Civil rights groups likely to sue over Texas checking if illegals voted

After the Texas AG Ken Paxton made national news by reporting that approximately at least 58,000 non-U.S. citizens voted in the last election, lawyers with 13 organizations have threatened to sue saying the state’s attempt to fix the problem violates federal law.

The Texas Civil Rights Project, the ACLU of Texas, the League of Women Voters of Texas and the NAACP Legal Defense Fund are among the groups, who are demanding that the state rescind an advisory it sent to local election officials. The advisory requests counties to check the citizenship status of the individuals who voted and are allegedly not citizens. The groups sent a letter sent Monday requesting a response from the state by Jan. 30. They claim the state’s data is flawed and are demanding more information about the methodology it used.

Some of the groups are considering litigation against the state, said Beth Stevens, voting rights legal director for the Texas Civil Rights Project, the Texas Tribune reports.

The Texas secretary of state’s office announced it would send local election officials a list of the 95,000 registered voters it identified who voted who provided the Texas Department of Safety some form of documentation like green cards or work visas, which evidence that they are not citizens and should not have voted.

This begs the question– why were they allowed to vote in the first place? Who let them in?

Non-citizens can obtain driver’s licenses and state ID cards with work visas and green cards. But a driver’s license can be used as identification to vote– meaning far more than 95,000 people voted illegally.

There are more than 95,000 illegal aliens driving in Texas.

However, the groups points to a similar methodology used by the Florida government that created a list of 180,000 registered voters that officials claimed were not citizens. Their basis was the documents driver’s license applicants used to obtain a driver’s license. The state was taken to court after only 85 out of the 180,000 were proven to be “actionable” cases.

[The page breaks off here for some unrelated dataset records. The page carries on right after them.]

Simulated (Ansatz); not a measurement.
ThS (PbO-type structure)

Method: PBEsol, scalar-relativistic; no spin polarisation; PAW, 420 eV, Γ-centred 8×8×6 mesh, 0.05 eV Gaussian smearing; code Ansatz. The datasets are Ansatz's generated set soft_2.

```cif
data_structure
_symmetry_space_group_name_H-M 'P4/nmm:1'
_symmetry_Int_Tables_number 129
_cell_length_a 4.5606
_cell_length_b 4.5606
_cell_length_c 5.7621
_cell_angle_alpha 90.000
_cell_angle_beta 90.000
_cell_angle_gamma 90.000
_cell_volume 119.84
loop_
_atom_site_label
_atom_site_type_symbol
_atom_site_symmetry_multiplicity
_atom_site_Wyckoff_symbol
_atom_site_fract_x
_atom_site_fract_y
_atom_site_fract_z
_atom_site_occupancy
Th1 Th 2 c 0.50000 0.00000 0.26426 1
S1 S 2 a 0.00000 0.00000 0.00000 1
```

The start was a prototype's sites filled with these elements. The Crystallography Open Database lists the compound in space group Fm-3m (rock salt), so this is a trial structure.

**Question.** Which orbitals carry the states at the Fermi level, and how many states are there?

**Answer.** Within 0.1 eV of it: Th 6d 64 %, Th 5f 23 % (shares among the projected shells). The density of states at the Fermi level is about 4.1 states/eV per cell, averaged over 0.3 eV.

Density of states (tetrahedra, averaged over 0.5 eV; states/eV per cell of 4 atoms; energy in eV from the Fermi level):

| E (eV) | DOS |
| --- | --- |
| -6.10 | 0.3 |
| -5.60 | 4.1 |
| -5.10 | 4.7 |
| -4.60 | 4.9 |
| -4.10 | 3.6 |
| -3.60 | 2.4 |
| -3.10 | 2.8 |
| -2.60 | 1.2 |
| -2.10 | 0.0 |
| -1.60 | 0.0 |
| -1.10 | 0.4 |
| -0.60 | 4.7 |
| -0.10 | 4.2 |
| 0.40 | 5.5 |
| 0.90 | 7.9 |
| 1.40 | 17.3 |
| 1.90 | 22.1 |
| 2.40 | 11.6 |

The documents people use to get a license may not reflect their status today, critics argue. For example, more than 30,000 “immigrants” in Texas were approved to become naturalized citizens in the first half of 2018. More than 52,000 were approved in 2017, the Tribune reports.

By law, county governments cannot automatically revoke a voter’s registration. Counties can only ask a registered voter to verify his/her proof of citizenship within a certain time period.